This series of moving image pieces was conceived as either single screen works or a 4-screen installation.

The video works are “durational”  8-hour recordings designed for gallery/domestic viewing or other “public space”.

The individual recordings are the result of over a year shooting the same urban landscape scene for 8 hours per day. Each piece shows, more or less exactly, the same area of the Thames Path in Hammersmith, London, with the 4-screen installation showing recordings from the four different seasons of the year.

The works exist at the intersection of moving image (video presentation in form) and painting (wall hung, two dimensional, silent). Importantly (for the artist!) the works are conceived within the chosen time frame of the viewer, as a painting is, rather than in the time frame of the maker, as is ubiquitous with moving image works of all types.

The content refers back to a long tradition of English landscape representation – in painting to Turner, Whistler etc but extended here to the moving image.

Formally, there is a strong internal dialectic between the natural and man-made worlds represented by the two halves of the frame – the “natural” represented by the water, tides, sunlight, birds etc and the “man-made” represented by the embankment wall, the path, the (hidden) building and the passing people with all their varying activities. These opposing principles are sometimes intersected, for example by waves cast by unseen boats and the occasional interaction between the people and the natural world – water, birds etc.

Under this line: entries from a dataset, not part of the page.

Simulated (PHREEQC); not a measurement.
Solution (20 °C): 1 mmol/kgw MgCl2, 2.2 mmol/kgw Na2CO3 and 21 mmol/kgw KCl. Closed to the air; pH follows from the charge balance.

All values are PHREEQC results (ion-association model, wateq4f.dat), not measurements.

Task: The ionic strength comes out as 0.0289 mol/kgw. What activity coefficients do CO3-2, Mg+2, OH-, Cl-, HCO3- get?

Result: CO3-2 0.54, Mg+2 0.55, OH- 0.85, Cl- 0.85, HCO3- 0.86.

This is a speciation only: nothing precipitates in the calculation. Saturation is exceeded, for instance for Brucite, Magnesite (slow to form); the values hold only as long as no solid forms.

The essence of the piece is of multilayered reflections: the internal processes of the maker and the viewer; the light on the water; the light reflected in the contemporary building from which the filming is done down on to the subject matter below ; the reflection of the movement of the water against the man-made embankment; the pull of the moon creating the tides . . .

Whereas the single screen versions work more as paintings and are best silent, the installation has a background soundtrack.